A better, but more complex Nexus, would try to mix up the champs categorically. Suppose we made a set of categories of champs. Champs released in the last two years. Champs the player doesn't have. Champs the player has unawakened. Champs in the top 30% of burst damage. Champs with strong healing. Champs updated in the last eighteen months. Etc. Not necessarily guaranteed to be completely free of duds, but more likely to contain useful champs that are useful in *different* ways. And then the Nexus crystal picked three *categories* for its three choices, and then picked randomly for each category. Players would have some chance of awakening a champ they have unawakened. They would have a chance to get a champ they didn't have. They would have a chance to get a recent champ. Not a guaranteed chance, because the Nexus would have to pick the category first. But a reasonable chance. And more importantly, the odds of all three champs offering a genuinely different choice to the player would be much higher.
I'm not sure I'm explaining the idea clearly, but I hope the basic concept is understandable. I'm not so much advocating for a Nexus with nothing but god tier champs in it. I'm advocating for a Nexus crystal to not contain "duplicates" where we extend the definition of "duplicate" to be not just literal duplicate, but also champs that for the most part might as well be the same thing. Iron Man, Superior Iron Man, and Iron Patriot really should never show up in the same Nexus crystal simultaneously.
I think this helps both the player pulling one and the player pulling lots. The player pulling one has a greater chance of not being completely disappointed, while the player pulling many has a lower chance of being bored with each crystal, because there's more likely to be significant choice going on per crystal, even if the player is "fishing" for one specific champ out of dozens of crystals. Maybe neither player gets what they want every pull, but they are more likely to get second or third choices. And at least they will feel like their choice is a meaningful choice. Choosing between a new champ and awakening a champ is a meaningful choice, even if neither champ is god tier.
It's an easy Google.
My point isn't that they take too much money. My point is that the current revenue, circa 300m, will need to be retained. Not for kabam, not for running the game, but because a wider financial edifice now relies on that revenue stream, or replacement thereof by new content or games.

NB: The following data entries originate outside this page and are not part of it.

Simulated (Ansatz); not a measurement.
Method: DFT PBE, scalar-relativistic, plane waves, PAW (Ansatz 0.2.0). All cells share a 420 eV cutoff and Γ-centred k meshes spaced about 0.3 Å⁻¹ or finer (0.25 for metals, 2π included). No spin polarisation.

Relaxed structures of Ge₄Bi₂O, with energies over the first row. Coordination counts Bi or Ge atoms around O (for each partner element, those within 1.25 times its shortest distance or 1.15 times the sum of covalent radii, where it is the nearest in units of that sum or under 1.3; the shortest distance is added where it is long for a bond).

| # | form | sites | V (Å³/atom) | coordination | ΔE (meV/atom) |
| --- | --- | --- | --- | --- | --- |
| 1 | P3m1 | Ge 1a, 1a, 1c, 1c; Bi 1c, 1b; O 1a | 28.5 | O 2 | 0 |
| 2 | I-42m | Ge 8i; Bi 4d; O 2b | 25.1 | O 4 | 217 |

There is absolutely nothing wrong with the amount of money mcoc makes.
My point was that any ideas on how to improve the experience for players, need to bear in mind the entirely legitimate and proper ambitions and expectations for kabam / netmarble to monetise mcoc. And how much money is needed.
So when people talk about bundling 5* sig stones in content (let alone 6* sig stones) where currently an offer for 85 5* sig levels in the recent daily sig stone offer was for $50, people need to bear in mind just how much revenue mcoc will LOSE of they start doing that.
Same with increasing access to 6* shards.
My point, in short, is that many of these ideas to improve the experience of players, have focused on more free stuff. Kabam can't do that as it will kill the game just as fast as anything else.
Ideas need to be focused on improving areas that will make, from a lapsed 4.99 unit subscription player all the way through to Seatin at $12k a year, continue to spend.
My reference of you, @DNA3000 was that I thought I recalled you mentioning a similar point on the delicacy of that balancing act.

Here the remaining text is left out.